1. The Invention of the Steam-Drive

The first low pressure steam-drive was invented in 1765 by the Scottish engineer James Watt (1736–1812). Fact is, that Heron of Alexandria (around 60 AD) invented an early version of the steam turbine, but his “steamball”, named “Aeolopile”, served more as an amusement for the observer than any real mechanical purpose.

Generally the invention of the steamboat has been accredited to the American Robert Fulton. On his first trip on 7th August 1807, he actually made the journey up the Hudson River, from New York to Albany without the use of sails. His “Clemont” needed a full 32-hours to complete the 150-mile trip. Only a few weeks later, on 4th September, passengers started paying a fare, to be the first to experience a trip on Fultons “North River Steam Boat”.

Successful experiments with machine-driven ships had been carried out, before Fulton commercialised steam navigation. For example, the Frenchman Marquis de Jouffroy d’Addan, sailed down the Saône near Lyon, as early as 1776 using steam-drive. Names like James Rumsay, Samuel Morey or Robert Stevens should also be mentioned here.

The British are more likely to consider William Symington to be the true inventor of steam navigation. In March 1803 he built the “Charlotte Dundas”, the first general-purpose steamboat but he was not able to undertake further development for the purpose of commercial usage in his lifetime. Credit will probably still go to Robert Fulton as the inventor of the steamboat.

2. The Steamers

The advantages of steam navigation compared to the usage of wind power are obvious: With conventional sailing methods you had to rely on favourable weather, whereas the steam machine enable navigation independent from the weather conditions, which the sailors had no way of influencing. It is understandable that the new technique quickly found a place in shipping. In the beginning of the 19th century, the construction of steam-powered vessels gained in importance.

The “Savannah” was the first steam-powered vessel to cross and recross the Atlantic Ocean in 1819.

After a five year building period, the “SS Great Britain”, constructed by Isambard K. Brunel, was launched in 1843. She was the “mother of all modern ships” and with a length of 98 metres, she was not only the largest but also the first iron hulled screw propeller-driven, steam-powered passenger liner to cross the Atlantic Ocean at the time. You can still visit this impressive sixmasted ship today. In 1970 the “SS Great Britain” was towed from the Falkland Islands back to her home harbour of Bristol, where she was lovingly restored and can now be admired as a symbol of Victorian splendour.

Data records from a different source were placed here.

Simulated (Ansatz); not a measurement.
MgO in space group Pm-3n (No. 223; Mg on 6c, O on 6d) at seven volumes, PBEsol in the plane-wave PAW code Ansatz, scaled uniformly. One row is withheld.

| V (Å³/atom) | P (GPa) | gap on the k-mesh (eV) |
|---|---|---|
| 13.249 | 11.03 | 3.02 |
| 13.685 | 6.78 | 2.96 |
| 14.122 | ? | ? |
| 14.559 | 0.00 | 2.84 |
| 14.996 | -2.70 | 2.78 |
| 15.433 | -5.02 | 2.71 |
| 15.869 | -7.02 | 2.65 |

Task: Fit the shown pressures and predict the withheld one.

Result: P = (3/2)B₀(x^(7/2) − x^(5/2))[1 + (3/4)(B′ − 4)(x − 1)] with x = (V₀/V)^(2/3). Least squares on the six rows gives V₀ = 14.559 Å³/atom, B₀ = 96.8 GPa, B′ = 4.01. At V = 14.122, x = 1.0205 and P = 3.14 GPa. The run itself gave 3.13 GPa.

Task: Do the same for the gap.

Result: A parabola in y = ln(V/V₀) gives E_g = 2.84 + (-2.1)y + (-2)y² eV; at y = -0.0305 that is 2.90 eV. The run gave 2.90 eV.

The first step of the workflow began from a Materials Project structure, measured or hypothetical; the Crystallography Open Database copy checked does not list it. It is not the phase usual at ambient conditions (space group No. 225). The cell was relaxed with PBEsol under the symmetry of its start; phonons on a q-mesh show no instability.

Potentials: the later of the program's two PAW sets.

The “Great Eastern”, the biggest ship of her day, was launched in London in 1857. In 1866 the crew of this iron monster started a very special undertaking: the laying of the first transatlantic cable.

Other famous steam-powered vessels were the “Carnatic” (90 metres long; on 13th September 1869 she ran aground on a Coral Reef in the Red Sea), the “Dunraven” (a merchant ship, which also sank in the Red Sea in March 1876), the “USS Alabama” (an American steamer built in 1890) and the “Pourquoi Pas ?”, manufactured in 1908.

3. “Eiríkur Rauði” and “Pourquoi Pas ?”

The whaler mentioned in “Jónas Blondal”, the “Eiríkur Rauði”, is a threemasted steam bark. At the end of the 19th century steamers of this kind were often used for whaling (please note about whalingabout the history of whalingThe Hunt for Doeglings). The advantage of the rigging, typical for barks, was that the operation of the mizzen mast was a lot easier. This allowed more men to take part in the hunting and processing of the whales.

In the year 982, the Viking explorer “Eric the Red” discovered Greenland. “Eiríkur Rauði” is the Icelandic version of his name. The penultimate letter, the “eth”, is pronounced “th”, like in “father”.

To ensure a realistic portrayal of the whaler in the drawings, a model of the “Pourquoi Pas ?” was used to draw the “Eiríkur Rauði”.

The original “Pourquoi Pas ?”, completed 1908 in Saint-Malo, had a very eventful history. Built as a research vessel, the threemaster was at the disposal of the Doctor and Commander Jean-Baptiste Charcot (1867–1936) for 28 years. The tragedy happened during the last expedition in the waters of Greenland: On 16th September 1936 the “Pourquoi Pas ?” hit a submerged rock off Bargafjord, 30 sea miles from the Icelandic seaport of Reykjavík. Charcot and 42 of his crew were drowned. There was only one survivor.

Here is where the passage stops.